Software Sleuthing – The Act of Being a Detective! by Prabhat Mishra on June 17, 2020 1,185 views
Software sleuthing or debugging is a process of investigating a problem within a computer program. Since it’s an investigation, it always starts when someone notices or reports the problem.
The problem could be an error or performance issue or it could be a functional anomaly.
For example:
Problem #1 – A user is getting HTTP 403 Forbidden error even after providing required access permissions.
Problem #2 – A search operation at times takes more than a minute to give a response.
Problem #3 – Account balance being displayed varies from expected balance.
Note: if you are reporting a problem then make sure to include following details on the problem report
i). What were you doing?
ii). What happened?
iii). What you were expecting?
iv). Other evidence like URLs, snapshots, error messages etc.

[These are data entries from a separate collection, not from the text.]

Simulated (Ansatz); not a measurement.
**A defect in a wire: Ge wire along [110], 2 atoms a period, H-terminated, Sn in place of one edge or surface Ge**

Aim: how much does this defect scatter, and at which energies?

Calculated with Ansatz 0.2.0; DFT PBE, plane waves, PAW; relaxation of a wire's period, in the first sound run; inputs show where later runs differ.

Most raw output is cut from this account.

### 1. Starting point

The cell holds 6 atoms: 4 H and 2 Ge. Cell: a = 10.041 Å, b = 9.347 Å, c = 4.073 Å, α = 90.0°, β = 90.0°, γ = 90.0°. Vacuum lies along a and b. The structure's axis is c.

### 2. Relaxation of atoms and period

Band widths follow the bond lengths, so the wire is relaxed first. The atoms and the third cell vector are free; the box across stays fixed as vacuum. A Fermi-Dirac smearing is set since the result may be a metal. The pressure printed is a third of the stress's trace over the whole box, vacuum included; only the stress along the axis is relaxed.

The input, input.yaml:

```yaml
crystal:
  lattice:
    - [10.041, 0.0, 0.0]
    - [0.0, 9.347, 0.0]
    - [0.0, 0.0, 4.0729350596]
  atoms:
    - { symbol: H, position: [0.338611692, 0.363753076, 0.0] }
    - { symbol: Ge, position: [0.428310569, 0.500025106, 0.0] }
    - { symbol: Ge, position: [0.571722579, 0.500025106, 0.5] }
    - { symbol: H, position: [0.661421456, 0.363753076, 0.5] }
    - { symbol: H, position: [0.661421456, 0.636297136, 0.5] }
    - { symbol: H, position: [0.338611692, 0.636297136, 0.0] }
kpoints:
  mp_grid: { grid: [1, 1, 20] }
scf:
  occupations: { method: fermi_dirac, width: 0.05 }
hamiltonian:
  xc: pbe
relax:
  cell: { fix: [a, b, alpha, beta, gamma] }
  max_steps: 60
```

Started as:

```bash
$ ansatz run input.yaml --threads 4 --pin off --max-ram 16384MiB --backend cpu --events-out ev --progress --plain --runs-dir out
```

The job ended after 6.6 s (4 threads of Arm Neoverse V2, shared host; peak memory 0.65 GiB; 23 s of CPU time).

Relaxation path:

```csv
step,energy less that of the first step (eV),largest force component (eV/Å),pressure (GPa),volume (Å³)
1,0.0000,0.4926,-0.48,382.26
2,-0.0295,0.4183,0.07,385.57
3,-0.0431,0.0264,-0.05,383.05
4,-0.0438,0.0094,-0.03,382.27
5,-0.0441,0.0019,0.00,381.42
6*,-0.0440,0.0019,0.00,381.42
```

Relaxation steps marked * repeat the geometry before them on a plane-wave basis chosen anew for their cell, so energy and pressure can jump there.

This information gives the investigating team a good head start.
Let’s Start the Investigation:
- Once you receive the problem report, don’t be in a hurry to fix the problem. It’s worthwhile finding as many defects as possible and fixing them together.
- Analyze initial facts provided along with the problem. I would say read it multiple times.
- Recreate the issue using the same steps reported.
- Build a basic test case just recreating the issue.
- Run the test case and document the outcome as investigation facts.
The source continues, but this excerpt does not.